Nationalist advocate or globalist superpower? China has resumed its quest for world dominance as the United States fades into the sunset. After acquiring more than the required number of commitments to its ambitious “One Belt One Road” initiative, the President Xi Jinping road show continues with the next stop apparently headed to Latin America.
Chinese Ambassador to Argentina Yang Wanming recently wrote an op-ed in the Argentinian publication, Clarin, which gives the world an opt-in to China’s vision for establishing warmer relations with Latin America.
Typical of China’s approach to enticing countries to come on-board the train of “Xi Jinping Thought”, the rhetoric is inundated with massive dollar figures in investments and trade opportunities:
“It is estimated that in the next 15 years, China will import goods for $24 Trillion and invest $2 Trillion in other countries which will increase its demand for good quality products from Latin America, promoting the increase of exports from this region.”

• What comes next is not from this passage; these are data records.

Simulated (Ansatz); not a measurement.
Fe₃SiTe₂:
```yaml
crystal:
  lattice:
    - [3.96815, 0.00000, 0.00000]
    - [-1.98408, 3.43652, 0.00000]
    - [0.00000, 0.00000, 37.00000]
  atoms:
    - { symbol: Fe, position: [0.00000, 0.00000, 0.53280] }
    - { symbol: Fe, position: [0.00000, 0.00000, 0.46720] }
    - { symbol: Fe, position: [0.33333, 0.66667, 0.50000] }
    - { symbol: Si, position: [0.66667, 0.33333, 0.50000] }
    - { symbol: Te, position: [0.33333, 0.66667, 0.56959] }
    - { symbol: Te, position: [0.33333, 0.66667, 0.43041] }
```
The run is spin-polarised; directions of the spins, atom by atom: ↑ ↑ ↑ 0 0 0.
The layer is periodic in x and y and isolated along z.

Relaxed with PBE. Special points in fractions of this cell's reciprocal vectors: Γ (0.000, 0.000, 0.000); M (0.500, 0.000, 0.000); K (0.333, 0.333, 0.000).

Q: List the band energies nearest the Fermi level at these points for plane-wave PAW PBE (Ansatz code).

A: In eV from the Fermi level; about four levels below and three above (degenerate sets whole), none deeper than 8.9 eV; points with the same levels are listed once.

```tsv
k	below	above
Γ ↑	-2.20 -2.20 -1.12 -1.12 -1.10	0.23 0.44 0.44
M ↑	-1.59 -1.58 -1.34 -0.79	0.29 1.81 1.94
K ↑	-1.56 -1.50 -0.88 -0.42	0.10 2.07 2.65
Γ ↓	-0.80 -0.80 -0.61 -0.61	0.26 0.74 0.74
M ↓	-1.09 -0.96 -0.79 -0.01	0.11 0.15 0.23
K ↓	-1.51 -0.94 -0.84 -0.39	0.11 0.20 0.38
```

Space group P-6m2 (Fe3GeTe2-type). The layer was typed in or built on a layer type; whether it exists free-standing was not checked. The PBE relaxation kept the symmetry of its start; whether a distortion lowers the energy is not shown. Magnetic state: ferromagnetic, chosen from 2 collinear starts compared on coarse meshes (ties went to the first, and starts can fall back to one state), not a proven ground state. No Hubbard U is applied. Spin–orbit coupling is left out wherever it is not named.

Ambassador Yang felt it necessary to remind Latin Americans the market size China’s population of 1.370 Billion can offer for the production of goods and services:
“Likewise, China has abundant productive capacity, able to satisfy the need of Latin American countries with regard to the integration of infrastructure and productive competitiveness. Both sides can take advantage of these opportunities so that China’s market, capital and technology advantages inject strength into Latin America’s sustainable development.”
It all sounds good but Latin America should first seek the advice of Sri Lanka before buying into Ambassador Yang’s sales pitch.
In 2010, China funded 80% of Sri Lanka’s $1.3 Billion deep-sea port project in Hambantota which is located near the country’s southern coast. The funding was part of China’s One Belt One Road initiative; President Xi’s legacy defining project aimed at connecting China to Asia, Europe, the Pacific and Latin America.
Unfortunately, the port project was not successful. It did not generate the required amount of traffic or the number of jobs Sri Lanka had projected. However, Sri Lanka was still indebted and had to repay the loans to China.
With the prospect of all of its revenues going to debt servicing, Sri Lanka had no option but to lease the port back to China for 99 years and repay the debt with lease money.
It was a win-win situation for China. Hambantota provided China with a port that would bring in minerals and metals from Africa and oil from the Middle East to its own ports.
Ambassador Yang resumes his sales pitch to Latin America by promising “deep strategic coordination” and a common push for “common destiny” which is President Xi’s synonym for globalism.
The United States has long warned Latin America of China’s practice of using “predatory lending practices” to further its political and economic influence on regions that are on its radar.
U.S. Secretary of State Rex Tillerson in a speech last October 2017 said that countries that subscribe to China’s predatory practices end up with “enormous levels of debt”.
It remains to be seen if Latin America which has more conservative governments in place will favourably respond to China’s overtures.